The border checkpoint: CORS
The checkpoint sits at Origin City’s exit and is staffed by your own city’s officials, meaning the browser, not the server. Mail within your own city never sees it. Routine cross-city mail (simple requests) is waved through. Consequential mail requires an advance letter first (the OPTIONS preflight), and the warehouse consults its posted partner-city list (Access-Control-Allow-Origin) before clearing it. And sometimes the warehouse ships the package anyway, but your own checkpoint impounds it on return: CORS blocks the reading, not always the sending.
Courier rules on the highway: HTTP versions
HTTP/1.0: one truck, one delivery, rebuild the road. HTTP/1.1: road stays open, but trucks travel single-file. HTTP/2: parcels interleaved in shared trucks, but one pothole halts the whole convoy. HTTP/3 (QUIC): independent lanes per stream, so a pothole in one lane delays only that lane.
Large deliveries
Multipart requests are one order split across several labelled parcels; streaming responses are the warehouse shipping as it packs.
The legend: full city-to-concept mapping
| City element | Concept |
|---|---|
| Origin City / API City | Origins (domains) |
| You, a citizen who only sends mail | Browser / client |
| Mail-order warehouse | Server |
| Clerks with no memory of past orders | Statelessness |
| Customer card you enclose each time | Cookie / session token |
| Dispatch supervisor assigning clerks | Load balancer |
| Highway between cities | TCP connection |
| Confirming the highway is open | 3-way handshake |
| Standing arrangement, road stays open | Keep-alive / persistent connection |
| Covered, armored route | TLS (HTTPS) |
| Sealed envelope | HTTP message |
| Address & instructions on the outside | Headers |
| Order form inside | Body |
| Verb on the order form | Method (GET/POST/PUT/PATCH/DELETE) |
| Stamped notice on the reply | Status code family |
| Home storeroom + batch stamp | Cache + ETag / Cache-Control |
| Postcard, no package attached | 304 Not Modified |
| Checkpoint at your city’s exit | CORS (browser-enforced) |
| Advance letter before consequential mail | OPTIONS preflight |
| Warehouse’s posted partner-city list | Access-Control-Allow-Origin |
| Courier rules on the shared highway | HTTP versions 1.0 → 1.1 → 2 → 3 |
Future city extensions: system design roadmap
- City archive / records office → Database
- Sorting depot where mail waits → Message queue (Kafka/SQS)

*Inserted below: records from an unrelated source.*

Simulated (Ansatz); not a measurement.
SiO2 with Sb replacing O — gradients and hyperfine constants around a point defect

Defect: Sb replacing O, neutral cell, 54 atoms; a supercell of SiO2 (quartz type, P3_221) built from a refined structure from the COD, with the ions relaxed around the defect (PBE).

- Regional branch warehouses near your city → CDN
- Checkpoint’s daily mail quota → Rate limiting
- Multiple warehouses, supervisor picks one → Horizontal scaling + load balancing
Retention Checks
Answer from memory:
- Narrate one envelope’s full round trip: highway opening → checkpoint → warehouse → stamped reply.
- Why is PUT safe to retry on a timeout but POST isn’t?
- What’s the difference between 301, 302, and 304?
- Why doesn’t keep-alive fix head-of-line blocking? Why doesn’t HTTP/2 fully fix it either? What does HTTP/3 change?
- When does a CORS preflight fire, and who enforces CORS: browser or server?
- A CDN asset hasn’t changed in 6 months; the client sends
If-None-Matchwith its ETag. What comes back, and what’s in the body?
Rule of thumb: wherever you stall while narrating, that’s the concept to revisit. Nothing else.
The Map

Links: [[System Design City]] · [[TCP-IP]] · [[System Design - Caching]] · [[System Design - Load Balancing]]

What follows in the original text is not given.